Dutch domain name market contracts further in first half of 2025

Businesses look critically at asset portfolios in challenging climate

In the first half of 2025, the Dutch domain name market continued to contract. Although some domain name extensions have yet to publish their data, the numbers from market leaders .nl (down 1.55 per cent) and .com (down 5.2 per cent in Q1) provide a clear picture. Those 2 TLDs account for 84 per cent of all names registered in the Netherlands. While the number of Dutch-registered domain names in the new TLDs rose by a very healthy 21 per cent, the absolute number of names involved was relatively small.

Businesses row back

As for the underlying causes, it seems that the current enterprise climate is driving cancellations, as businesses look critically at their online assets, including their domain name portfolios. Another factor is likely to be the rise in the cost of hosting services seen in recent years. Providers have increased prices partly in response to general inflation and higher energy costs. Within the business community, there is also growing awareness of the importance of website and domain name security and a recognition that having a smaller domain name portfolio makes security control more straightforward.

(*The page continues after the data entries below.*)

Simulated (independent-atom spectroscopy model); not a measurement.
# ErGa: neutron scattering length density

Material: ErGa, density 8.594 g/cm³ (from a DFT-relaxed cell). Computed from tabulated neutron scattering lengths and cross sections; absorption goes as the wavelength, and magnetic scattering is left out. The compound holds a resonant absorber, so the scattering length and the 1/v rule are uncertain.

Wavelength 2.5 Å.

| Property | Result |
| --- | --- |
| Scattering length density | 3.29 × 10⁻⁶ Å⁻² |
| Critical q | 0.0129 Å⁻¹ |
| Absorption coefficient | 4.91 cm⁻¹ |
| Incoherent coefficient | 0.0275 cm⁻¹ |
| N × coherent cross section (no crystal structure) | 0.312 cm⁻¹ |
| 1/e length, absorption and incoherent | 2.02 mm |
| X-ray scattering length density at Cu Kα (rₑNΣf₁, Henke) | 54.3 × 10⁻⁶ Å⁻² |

Challenging enterprise climate

Domain name registrations are driven mainly by business activity. We therefore keep a close eye on the data published by Statistics Netherlands and the Dutch Chamber of Commerce. In the first half of 2025, the total number of active businesses in the Netherlands increased slightly, by 1.4 per cent, but that was the lowest growth figure in 25 years. The slowdown is attributable mainly to record business closures (up 23 per cent, year on year) in combination with a decline in start-ups (down 17 per cent, year on year).

Those numbers reflect the prevailing economic sentiment. Consumer confidence – another key indicator – is at a very low level. The current minus 36 is well below the long-term average of minus 10. In the face of geopolitical tensions and nervous about the future, consumers are disinclined to loosen their purse strings. As a result, capacity utilisation is down, especially amongst industrial companies, due to a structural mismatch between capacity and demand.

.nl contracts further

The .nl zone showed no sign of recovery in the first half of 2025. In fact, the rate of contraction continued to quicken, from 0.8 and 1.12 per cent in the first and second halves of 2024 to 1.55 per cent in the latest half year. The declining number of domain names is mainly a reflection of widespread cancellations. On the positive side, the number of new registrations was 4 per cent up on the second six months of 2024.

More first-time registrations planned

Those new registrations depend more heavily on people building their first websites, because the intention to register additional domain names is quite weak amongst existing registrants. We know that from the biannual survey that NielsenIQ conducts for SIDN. In 2023, 27 per cent of existing registrants had further registration plans, but the figure is now just 20 per cent. By contrast, 6.6 per cent of respondents who don’t yet have domain names said they intended to register one, compared with 4.5 per cent in 2023.

.com stable in the Netherlands

The worldwide domain name market grew by 1.1 per cent in the first quarter of 2025, which represents a year-on-year increase of 1.7 per cent. The .com extension contracted by 1.3 per cent at the global level in 2024, but was gaining popularity in the Netherlands until recently. Its growth here appears to be partly down to start-ups choosing .com with a view to international expansion, but the marketing activities of .com’s operator Verisign have probably been influential as well.

Outlook for the second half of 2025

Market developments over the months ahead are likely to depend considerably on the number of businesses in the Netherlands. Will the high rate of closures continue, or will we see a recovery? And will the number of start-ups increase? Such macroeconomic factors are difficult to predict, but have major implications for .nl.